Ha! So. Worried I might have exaggerated I wondered if I'd written an email with the sleep etc. recorded, and found an account of the ride I'd ridden... I don't think I posted it anywhere, and reading it now it feels like it captures some small part of the huge effort involved. for me it was the hardest thing I've ever ridden. That 3rd night was so hard. and so slow. there were a couple of hours I was broken and sure I'd pack when I got to the control. Anyway ladies and gentlemen, if you've got time spare, pull up a chair: this is what I made of the last MC1K:
Mille Cymru
I thought that having done the Bryan Chapman I'd done a really hard ride in Wales, and that compared to Wessex, Wales wasn't that hard. Er no. The MC1K was really hard. It was a ride that hammered your legs with constant successions of steep hills that have you out of the saddle, and needing to lay down power for a long time to get to the top. It was also a ride with amazing views, a great spirit amongst the riders, and great controls.
The first day was superb. However, arriving at the night control well after 1am, in a fair sized group of competent cyclists (so not that slow), I was 3 hours behind my planned ETA and (after quickly eating, showering, and changing) had only time for an hours sleep to get back on schedule to set out at dawn. And I still hadn't yet fully comprehended what was in store.

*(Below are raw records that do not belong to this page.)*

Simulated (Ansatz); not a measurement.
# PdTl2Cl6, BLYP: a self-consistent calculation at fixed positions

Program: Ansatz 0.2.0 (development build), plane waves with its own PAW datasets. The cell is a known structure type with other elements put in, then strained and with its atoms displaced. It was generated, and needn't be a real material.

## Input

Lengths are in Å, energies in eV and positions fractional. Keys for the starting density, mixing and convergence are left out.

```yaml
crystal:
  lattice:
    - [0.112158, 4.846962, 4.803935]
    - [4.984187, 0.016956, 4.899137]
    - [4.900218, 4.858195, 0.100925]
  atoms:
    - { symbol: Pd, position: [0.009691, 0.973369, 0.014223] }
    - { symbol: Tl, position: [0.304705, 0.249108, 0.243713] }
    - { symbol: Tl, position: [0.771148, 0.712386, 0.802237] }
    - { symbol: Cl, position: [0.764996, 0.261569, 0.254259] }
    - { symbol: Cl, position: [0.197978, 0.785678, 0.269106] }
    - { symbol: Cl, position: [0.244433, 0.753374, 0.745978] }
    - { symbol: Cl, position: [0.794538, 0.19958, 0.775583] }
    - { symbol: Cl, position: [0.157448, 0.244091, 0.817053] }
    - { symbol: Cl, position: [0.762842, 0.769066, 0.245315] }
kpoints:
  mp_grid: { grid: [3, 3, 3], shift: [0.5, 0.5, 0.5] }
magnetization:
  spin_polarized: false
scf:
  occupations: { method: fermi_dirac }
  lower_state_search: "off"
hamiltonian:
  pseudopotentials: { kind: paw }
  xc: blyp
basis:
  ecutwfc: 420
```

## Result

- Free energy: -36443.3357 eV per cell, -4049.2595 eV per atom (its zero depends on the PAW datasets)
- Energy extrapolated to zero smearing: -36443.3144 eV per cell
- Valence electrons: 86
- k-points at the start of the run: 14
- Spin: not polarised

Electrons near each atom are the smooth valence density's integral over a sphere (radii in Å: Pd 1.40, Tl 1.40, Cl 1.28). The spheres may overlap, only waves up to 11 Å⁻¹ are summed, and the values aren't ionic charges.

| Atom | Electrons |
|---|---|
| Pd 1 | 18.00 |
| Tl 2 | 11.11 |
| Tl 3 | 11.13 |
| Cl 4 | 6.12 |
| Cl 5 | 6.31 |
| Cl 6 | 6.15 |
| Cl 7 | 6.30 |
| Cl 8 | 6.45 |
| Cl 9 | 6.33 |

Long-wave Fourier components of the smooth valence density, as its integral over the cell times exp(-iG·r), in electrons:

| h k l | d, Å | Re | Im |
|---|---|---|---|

But on day 2, after only a few hours pedalling, we turned left out of an innocuous valley on to a steady climb, which turned into a steep, long climb, which turned into a mountain, that kept climbing and climbing into the clouds above, and I finally started to realise this was going to be really very hard.
By the evening of a hard day two, after a never-ending series of 20%+ leg testers around the Pembrokeshire coast, we finally reached the amazing 'van of delights' control as the sun began to set. I felt happily punch drunk on the combination of achievement, views, exhaustion, sun, and sleep depravation. After missing the rain while shopping in Carmarthen Tesco @ 10pm we headed North through the darkenss, up the long steady climbs on wet roads back to the night control, not much further behind schedule, which was good. How hard could day 3 be?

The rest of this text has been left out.